The sights. The sounds. Great food and un-wanted presents!
It happens, you get given a gift that falls a little short of the new Aston Martin you wanted. In fact it could fall short of anything that might be thought of as tasteful. What do you do? Take it back of course. But it is very important to KNOW your rights rather than state that you know your rights.
Firstly, find out what the returns policy of the seller is. Most online or mail order companies are obliged to give a 28 day returns policy without question. This is for un-used items Some items may be exempt such as goods with a short shelf life, earrings, body jewellery, cosmetics and a whole heap of other stuff. The general rule I apply is, if you had received this returned item as a gift, would you want to use it (underwear for example)?
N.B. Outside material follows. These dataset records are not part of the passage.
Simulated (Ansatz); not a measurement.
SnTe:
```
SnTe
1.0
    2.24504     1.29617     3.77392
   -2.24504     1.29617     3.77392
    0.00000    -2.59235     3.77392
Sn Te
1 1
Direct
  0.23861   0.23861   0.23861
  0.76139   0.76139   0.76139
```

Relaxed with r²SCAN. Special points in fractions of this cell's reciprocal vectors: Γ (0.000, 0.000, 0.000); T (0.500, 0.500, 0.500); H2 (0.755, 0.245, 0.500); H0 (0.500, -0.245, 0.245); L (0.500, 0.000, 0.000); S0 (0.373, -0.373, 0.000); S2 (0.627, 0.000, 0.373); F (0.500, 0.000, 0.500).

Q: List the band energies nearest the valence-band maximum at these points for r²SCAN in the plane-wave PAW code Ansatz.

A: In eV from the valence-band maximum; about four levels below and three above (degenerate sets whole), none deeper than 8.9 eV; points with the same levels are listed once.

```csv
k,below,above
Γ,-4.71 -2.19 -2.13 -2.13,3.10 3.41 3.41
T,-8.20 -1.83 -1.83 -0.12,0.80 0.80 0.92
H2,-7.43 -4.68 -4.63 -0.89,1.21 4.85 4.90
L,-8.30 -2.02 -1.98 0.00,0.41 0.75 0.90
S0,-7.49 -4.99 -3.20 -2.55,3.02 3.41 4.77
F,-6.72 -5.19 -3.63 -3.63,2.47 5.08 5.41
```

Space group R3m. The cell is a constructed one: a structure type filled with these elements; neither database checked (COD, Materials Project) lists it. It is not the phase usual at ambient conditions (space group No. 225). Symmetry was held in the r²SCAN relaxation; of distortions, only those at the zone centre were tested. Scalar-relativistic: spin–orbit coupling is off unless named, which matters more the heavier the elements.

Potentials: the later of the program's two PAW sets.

A retail shop doesn't have the same compulsory return time. The original idea being that you have had time to try the item on, feel the quality, check it over and consider the purchase, things you can't do without seeing it physically. Most returns to retailers are at their discretion with the exceptions of faulty items, goods un fit for the purpose sold (chocolate teapot?) or anything previously agreed.
Returns rather than refunds are more widely accepted, as the retailer retains your business. Refunds hurt the finances and also, my personal opinion, I think its a little un-ethical to refund to someone who didn't purchase it.
Now, don't think you can damage something and claim a refund because its faulty. Retailers know there products. They know when they've been tampered with and can refuse both exchange or refund on this basis. You could take them to court if you wanted, but its not a nice way to be found out as a liar! I have dealt with many people doing this over the years and it only hurts them. They take away their opportunity to do what many people do with an un-wanted gift, and sell it on ebay.
Rule one when buying. Mkae sure you understand the returns policy and don't buy if you don't like it.
Rule one when returning. Understand the returns policy and be prepared for surprizes. (many people buy in sales or faulty goods). I've had more than one person try and return something purchased 9 months previous that was half price in a sale. I've even returned items to find they were on offer when purchased e.g. a £20 book that was sold as a promotion for £4, and a train set that retailed for £40 sold as damaged for £8. Small fry I know, but you get the point.